Once upon a time I lived on a ranch in the heart of the California desert. The cows wandered up to the patio for table scraps in the evening, the herding dogs chased ATVs up the dusty driveways, and Geese cackled to each other moodily around a silvery pond. The work was backbreaking, the tan lines were infuriating, the mustaches were grand, and the country was raw, rough, and hauntingly beautiful.
It's been years since I worked with baby goats amidst the cacti, but as spring is here, my mind inevitably wanders back to those days spent dodging rattlesnakes and birthing mules. (My days were pretty nuts!) Spring is a time for adventures and new beginnings, for uncharted territory, and, most importantly, bad behavior.

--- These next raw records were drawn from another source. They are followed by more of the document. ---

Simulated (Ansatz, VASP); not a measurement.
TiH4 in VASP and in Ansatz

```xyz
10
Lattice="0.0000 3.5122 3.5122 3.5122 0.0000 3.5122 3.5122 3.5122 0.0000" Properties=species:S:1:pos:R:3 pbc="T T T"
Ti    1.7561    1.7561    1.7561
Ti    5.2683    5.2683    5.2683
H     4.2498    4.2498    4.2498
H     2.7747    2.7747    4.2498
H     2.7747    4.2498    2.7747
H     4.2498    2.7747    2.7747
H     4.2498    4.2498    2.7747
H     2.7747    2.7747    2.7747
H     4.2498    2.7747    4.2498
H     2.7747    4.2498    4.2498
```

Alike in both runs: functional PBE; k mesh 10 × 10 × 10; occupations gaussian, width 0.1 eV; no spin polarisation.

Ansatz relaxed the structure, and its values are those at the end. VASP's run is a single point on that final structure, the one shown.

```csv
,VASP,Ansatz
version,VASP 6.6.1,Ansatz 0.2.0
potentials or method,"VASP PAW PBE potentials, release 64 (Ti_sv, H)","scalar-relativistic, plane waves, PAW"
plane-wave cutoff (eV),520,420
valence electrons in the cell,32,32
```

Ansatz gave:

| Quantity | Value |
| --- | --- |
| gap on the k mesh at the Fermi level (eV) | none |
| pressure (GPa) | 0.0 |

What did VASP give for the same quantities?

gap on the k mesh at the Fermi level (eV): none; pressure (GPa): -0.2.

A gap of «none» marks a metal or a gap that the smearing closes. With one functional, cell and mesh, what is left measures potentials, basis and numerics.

In other words, spring is the perfect time for a good western. In all the hype over vampire tales and contemporary classics, the western seems to have gotten lost in shuffle, but that doesn't mean there aren't some fine examples of the genre out there. These seven spectacular contemporary westerns will give you a wild ride.
The Sisters Brothers by Patrick DeWitt
Many Westerns have a hearty, wholesome feel to them redolent of homespun cloth and the work ethic required to get you through a cattle run... but Patrick DeWitt's The Sisters Brothers is not that kind of Western. Rich, dark, and outrageous, The Sisters Brothers reads like a Tarantino movie in slow motion, the perfect book for a picnic in a ghost town.
Lonesome Animals by Bruce Holbert
Bruce Holbert's Lonesome Animals bings the very best western tropes out of retirement for a startling spin through the genre that will leave your heart racing. As a serial killer works his way through Native American corpses in the early decades of the 20th century, a dangerous lawman is called out of retirement to track the killer across three counties. A savage reinterpretation of the detective story in true western style, Holbert's Lonesome Animals evokes the rough-edged wisdom of Cormac McCarthy and Charles Portis while remaining original.
Ghosts of Wyoming by Alyson Hagy
Since the colonists first pushed westward in pursuit of prosperity, the West has been pressed into the service of the American dream. Wide open and drenched with light, the plains became the repository for all the possibilities this country could offer. Of course, the reality does not always live up to the romance, and no one quite captures the honest experience of modern life in one of America's least-populous states like Alyson Hagy. Brutally honest and powerfully present, Hagy's stories weave together time and place to form a vibrant picture of the true American West.
The Hot Country by Robert Olen Butler
Like Lonesome Animals, Robert Olen Butler's The Hot Country brings a modern twist to the traditional western by taking the story way back to the turn of the century. Harboring an American journalist under fire in a foreign land, a Mexican laundress of breathtaking beauty, German spies, and the threat of war in the wide open country, Butler's daring thriller may just be the perfect antidote to an ordinary day.
The Orchardist by Amanda Coplin
Writing in the epic American tradition of William Faulkner, Marilynne Robinson, and John Steinbeck, Amanda Coplin captures the essence of place with her stunning historical novel The Orchardist. Following two teenage girls as they take refuge among the flowering fruit trees of the Pacific Northwest, The Orchardist hews closely to the tradition of intimate family portraits under the great gaping Western sky without turning a blind eye to the darker motivations for manifest destiny.
The Round House by Louise Erdrich
Settling readers among the families of the Ojibwe reservation in North Dakota, Louse Erdrich's The Round House takes up the stories of Native Americans all-too-often left out of the traditional western tale. At once a coming-of-age story, a mystery, and a bold, captivating look at the modern family, Erdrich's novels will forever change the way you see the West.
Juliet in August by Dianne Warren
There's nothing quite like the dusty magic of a small town to fire up the imagination, and Juliet is one of the smallest towns there is. Taking up the tale of daily life in a one-horse town, after most of the horses have come and gone, Dianne Warren's Juliet in August paints an elegant, intimate portrait of contemporary Western life. Wading deep into the quagmire of the day to day, Warren isn't afraid to climb the front porch or wander through the trailer park in search of the real lives of modern Westerners.